Australian Jess Fox will lead a procession of world-class canoe slalom paddlers at this weekend’s Oceania championships in Auckland.

The 140-strong field has more than half coming from overseas to compete in the three-day championships at the new Vector Wero Whitewater Park in Manukau.

Fox is the reigning C1 world champion and created history in 2014, becoming the first paddler to hold C1 and K1 world titles at the same time.  Her K1 rivals this weekend include 2009 world champion Jasmin Schornberg (Germany) and New Zealand’s Olympic silver medalist Luuka Jones.

“There’s healthy competition between New Zealand and Australia for our summer races but add a few Czechs, French, Slovaks, Americans and Germans and it’s a great field that is definitely only positive for our preparation,” Fox said. “Although they are not in the same training phase as us, it’s still great to have some of the best international athletes here to compare ourselves to and lift our level.”

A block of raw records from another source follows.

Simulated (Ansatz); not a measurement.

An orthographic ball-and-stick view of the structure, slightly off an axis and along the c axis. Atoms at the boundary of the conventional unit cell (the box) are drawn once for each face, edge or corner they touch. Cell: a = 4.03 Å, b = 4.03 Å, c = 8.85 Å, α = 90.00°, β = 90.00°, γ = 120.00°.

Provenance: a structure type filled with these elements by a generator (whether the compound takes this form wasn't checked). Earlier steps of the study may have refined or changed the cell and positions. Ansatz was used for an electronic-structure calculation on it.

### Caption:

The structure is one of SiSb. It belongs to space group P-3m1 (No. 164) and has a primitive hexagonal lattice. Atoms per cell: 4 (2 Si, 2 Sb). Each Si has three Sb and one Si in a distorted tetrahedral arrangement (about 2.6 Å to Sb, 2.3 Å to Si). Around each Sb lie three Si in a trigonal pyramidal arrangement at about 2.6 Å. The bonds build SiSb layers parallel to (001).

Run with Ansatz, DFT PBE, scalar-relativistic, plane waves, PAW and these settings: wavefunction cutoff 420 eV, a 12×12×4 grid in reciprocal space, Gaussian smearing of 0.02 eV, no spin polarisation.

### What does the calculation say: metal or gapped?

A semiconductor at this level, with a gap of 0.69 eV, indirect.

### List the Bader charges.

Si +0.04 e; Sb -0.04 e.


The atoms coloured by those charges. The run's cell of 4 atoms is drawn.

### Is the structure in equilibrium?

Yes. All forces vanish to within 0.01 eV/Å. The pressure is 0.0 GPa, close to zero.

Fox won K1 silver at the London Olympics and bronze behind Jones in Rio. The 22-year-old has impeccable paddling pedigree – her father Richard, competing for Great Britain, finished fourth in the 1992 Olympics and won five world championship titles, while her French mum Myriam won two world titles.  Younger sister Noemie is also competing this weekend, with Fox hoping New Zealand’s fickle summer finally relinquishes its steady sou-westerly air-flow.

“I’m feeling better and more comfortable after a few more sessions but the wind is one of the hardest parts. It’s definitely a very hard and physical course – the stoppers make it really hard to keep the boat speed and it’s unforgiving when you get a little bit off line, as it’s hard to bring it back.”

In the men’s field, Great Britain’s Joe Clarke returns to New Zealand for the first time since winning K1 men’s gold in Rio, having bolstered his Olympic preparations with an intensive training camp on the West Coast last year.

France’s Mathieu Biazizzo is the top-ranked paddler, however, ranked No 3 in the world by the ICF, with Ondrej Tunka (Czech Republic) and Australia’s Lucien Delfour also ranked above Clarke.

Delfour, fresh from winning the New Zealand Open on the Mangahao River near Palmerston North last weekend, rates the Vector Wero course as a massive challenge.

“It’s probably one of the hardest courses in the world at the moment, not because it’s big, but because it’s so technical,” Delfour said. “It’s great that New Zealand has an artificial course of that size and it’s high quality but it’s hard work physically – you’ve just got to power yourself all the way down.”

Slovenia’s Matej Benus is the top-ranked C1 men’s paddler in the world at the moment, returning to New Zealand after finishing second at the Whitewater XL in November.  His keen rivals this weekend include Pierre-Antoine Tillard (France) and Ryan Westley (Great Britain), while Ben Gibb and Patrick Washer are the highest-ranked Kiwis in the field.

New Zealand-based Pacific Island paddlers competing this weekend include Fiji’s Daniel Tuiraviravi and Tauranga siblings Bryden and Ella Nicholas, who both represented the Cook Islands in Rio last year.

Entry to Vector Wero is free for spectators, with heats in both C1 and K1 starting on Saturday morning and Sunday and Monday featuring semifinals and finals.